Storm Kings: The Untold History of America's First Tornado Chasers

  • Lee Sandlin
Pantheon: 2013. 304 pp. $26.95 9780307378521 | ISBN: 978-0-3073-7852-1

Today, most 'tornado chasers' are hobbyists who literally chase, observe and photograph tornadoes in the central plains of the United States, popularly known as Tornado Alley. Lee Sandlin's chronicle Storm Kings features the country's first tornado hunters — its pioneering meteorologists. Although they lacked the technology for the physical chase, they shared a passion for understanding tornadoes, a feeling I share.

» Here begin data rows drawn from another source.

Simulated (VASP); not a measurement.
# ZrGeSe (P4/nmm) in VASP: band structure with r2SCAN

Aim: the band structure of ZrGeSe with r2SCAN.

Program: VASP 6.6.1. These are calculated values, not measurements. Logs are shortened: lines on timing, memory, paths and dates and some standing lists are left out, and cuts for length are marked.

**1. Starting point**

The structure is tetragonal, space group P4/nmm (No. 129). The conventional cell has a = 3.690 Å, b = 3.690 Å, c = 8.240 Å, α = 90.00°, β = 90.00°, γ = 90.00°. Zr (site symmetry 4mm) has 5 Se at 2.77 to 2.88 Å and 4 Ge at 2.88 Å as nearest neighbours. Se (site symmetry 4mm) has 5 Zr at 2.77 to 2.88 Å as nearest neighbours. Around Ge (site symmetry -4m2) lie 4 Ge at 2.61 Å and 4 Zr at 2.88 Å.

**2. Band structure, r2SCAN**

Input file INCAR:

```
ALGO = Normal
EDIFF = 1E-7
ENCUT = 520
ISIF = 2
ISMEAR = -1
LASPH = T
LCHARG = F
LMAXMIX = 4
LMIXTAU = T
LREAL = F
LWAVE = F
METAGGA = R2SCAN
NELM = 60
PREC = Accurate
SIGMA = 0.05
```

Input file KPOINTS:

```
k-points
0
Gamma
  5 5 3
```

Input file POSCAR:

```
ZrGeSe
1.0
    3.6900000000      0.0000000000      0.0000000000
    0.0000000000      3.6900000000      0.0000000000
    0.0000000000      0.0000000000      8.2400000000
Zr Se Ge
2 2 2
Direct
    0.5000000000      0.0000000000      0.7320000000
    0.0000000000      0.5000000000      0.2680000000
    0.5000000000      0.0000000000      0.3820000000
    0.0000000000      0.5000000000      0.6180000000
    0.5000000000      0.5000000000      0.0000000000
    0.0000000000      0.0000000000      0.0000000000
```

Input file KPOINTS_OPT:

Two tornadoes near Zurich, Kansas. The central region of neighbouring Oklahoma is the most tornado-prone site in the world. Credit: CHUCK DOSWELL

We now know that most tornadoes form from rotating storms called supercells, and result from a concentration of that rotation — in essence, what happens when a vortex forms in the water draining from a bathtub. The challenge for scientists today is to understand why so few storms produce tornadoes, and whether climate change will influence the frequency and intensity of these events.

From the early eighteenth to the early twentieth centuries, however — the period that dominates Storm Kings — the science of storms was in its infancy. Sandlin opens with US scientist and statesman Benjamin Franklin. Although best known for his investigation into the electrical nature of lightning, Franklin was also interested in tornadoes. He witnessed one in Maryland in 1754, recognizing the rotation of its whirling winds.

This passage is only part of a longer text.